Israel on Monday hosted the foreign ministers of four Arab nations and the United States in a bid to strengthen its position in a rapidly shifting Middle East.
The gathering brought together the top diplomats from all but one of the Arab countries that have normalized relations with Israel in U.S.-mediated negotiations.
That included three that signed the so-called Abraham Accords during the Trump administration in 2020 — the United Arab Emirates, Bahrain and Morocco — as well as Egypt, the first country to make peace with Israel.
Meeting at a resort in Israel’s southern Negev Desert, the ministers and Secretary of State Antony Blinken pledged to expand cooperation to include energy, environmental and security matters and try to bring others into the agreements.
“Just a few years ago this gathering would have been impossible to imagine,” Blinken said. “The United States has and will continue to strongly support a process that is transforming the region and beyond.”
Beyond the smiles and handshakes, a series of regional threats loomed over the gathering.
As the ministers gathered late Sunday, a deadly shooting rampage claimed by the extremist group Islamic State killed two young police officers in central Israel. Participants also repeatedly expressed misgivings over Iranian military behavior across the region and the possible renewal of the international nuclear accord with Iran.
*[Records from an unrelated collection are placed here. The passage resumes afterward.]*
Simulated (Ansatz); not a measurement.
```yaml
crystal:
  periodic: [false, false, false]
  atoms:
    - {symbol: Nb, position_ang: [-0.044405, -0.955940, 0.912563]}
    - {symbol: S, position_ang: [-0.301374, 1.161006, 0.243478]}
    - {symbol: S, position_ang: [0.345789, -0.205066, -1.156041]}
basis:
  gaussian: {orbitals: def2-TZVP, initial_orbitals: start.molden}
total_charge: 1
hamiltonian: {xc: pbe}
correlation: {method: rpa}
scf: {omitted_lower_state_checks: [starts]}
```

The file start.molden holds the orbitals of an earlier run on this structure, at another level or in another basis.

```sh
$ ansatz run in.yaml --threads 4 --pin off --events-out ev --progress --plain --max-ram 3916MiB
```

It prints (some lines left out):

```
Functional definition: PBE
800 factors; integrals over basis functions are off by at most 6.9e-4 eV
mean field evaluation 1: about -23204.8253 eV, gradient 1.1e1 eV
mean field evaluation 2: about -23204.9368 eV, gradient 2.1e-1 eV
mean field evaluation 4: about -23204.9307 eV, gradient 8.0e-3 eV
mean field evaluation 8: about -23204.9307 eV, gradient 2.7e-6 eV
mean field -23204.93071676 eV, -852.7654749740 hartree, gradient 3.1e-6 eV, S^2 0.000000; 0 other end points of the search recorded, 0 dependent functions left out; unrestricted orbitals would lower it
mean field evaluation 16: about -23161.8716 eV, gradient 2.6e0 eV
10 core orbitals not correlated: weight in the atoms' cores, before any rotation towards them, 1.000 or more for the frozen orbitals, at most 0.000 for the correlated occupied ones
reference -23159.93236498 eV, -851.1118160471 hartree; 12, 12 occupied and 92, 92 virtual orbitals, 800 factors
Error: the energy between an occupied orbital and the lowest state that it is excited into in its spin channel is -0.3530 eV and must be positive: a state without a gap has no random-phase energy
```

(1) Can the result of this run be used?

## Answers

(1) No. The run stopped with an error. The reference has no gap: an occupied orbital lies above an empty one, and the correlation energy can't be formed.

Meanwhile, Jordan’s king, whose government declined to participate in the foreign ministers’ meeting, instead visited the Israeli-occupied West Bank in solidarity with the Palestinians. King Abdullah II’s high-profile visit, and Jordan’s absence from the ministers’ meeting, were reminders that the Palestinian issue has not disappeared from the regional agenda.
Israeli Foreign Minister Yair Lapid said the group was “making history” as he announced the gathering would become an annual event. He said the countries were forming a partnership based on technology, religious tolerance, security and intelligence cooperation.
“This new architecture, the shared capabilities we are building, intimidates and deters our common enemies, first and foremost Iran and its proxies,” he said. “They certainly have something to fear. What will stop them is not hesitation or being conciliatory but rather determination and strength.”
The Arab ministers condemned Sunday night’s deadly shooting in the city of Hadera.
The gathering comes as the Biden administration has been working to renew the 2015 international nuclear deal with Iran. The agreement placed curbs on Iran’s nuclear program in exchange for billions of dollars in relief in sanctions relief.
With support from Israel, the Trump administration withdrew from the deal in 2018, causing it to unravel.
Although Iran has since raced ahead with its nuclear program, Israel and Gulf Arab countries are deeply concerned about restoring the original deal. Israel fears it does not include enough safeguards to prevent Iran from developing nuclear weapons. Both Israel and its Gulf allies also believe that relief from economic sanctions will allow Iran to step up its military activities across the region, including support for hostile militant groups.
Bahrain’s foreign minister, Abdullatif al-Zayani, said the need to cooperate was made “more urgent” by attacks by Iranian-backed militant groups and the unresolved nuclear issue.
“We need to put into practice the principles behind the accords, mainly those of dialogue, cooperation and mutual respect,” he said. “By doing so, we will demonstrate to the whole region what can be achieved by working together.”
Blinken sought to address the concerns about Iran on Sunday, saying that the U.S. sees “eye to eye” with Israel on the goal of making sure Iran never builds a nuclear weapon.
“We are both committed, both determined that Iran will never acquire a nuclear weapon,” he said.
Underscoring regional anxieties, Israel’s government hastily arranged the meeting of top diplomats from Arab countries that have normalized relations with Israel. The two-day gathering, with Blinken, took place at the kibbutz in the Negev Desert where Israel’s founding father, David Ben-Gurion, retired and is buried.
Lapid on Monday visited Ben-Gurion’s grave with Blinken. But the Arab ministers did not join them, citing scheduling issues. Such a visit would have been a remarkable step given the sensitivities with the Palestinians over Israel’s establishment. Palestinians blame Ben-Gurion for their “naqba,” or catastrophe, the term they use for the mass displacement of hundreds of thousands of Palestinians during the war surrounding Israel’s establishment in 1948.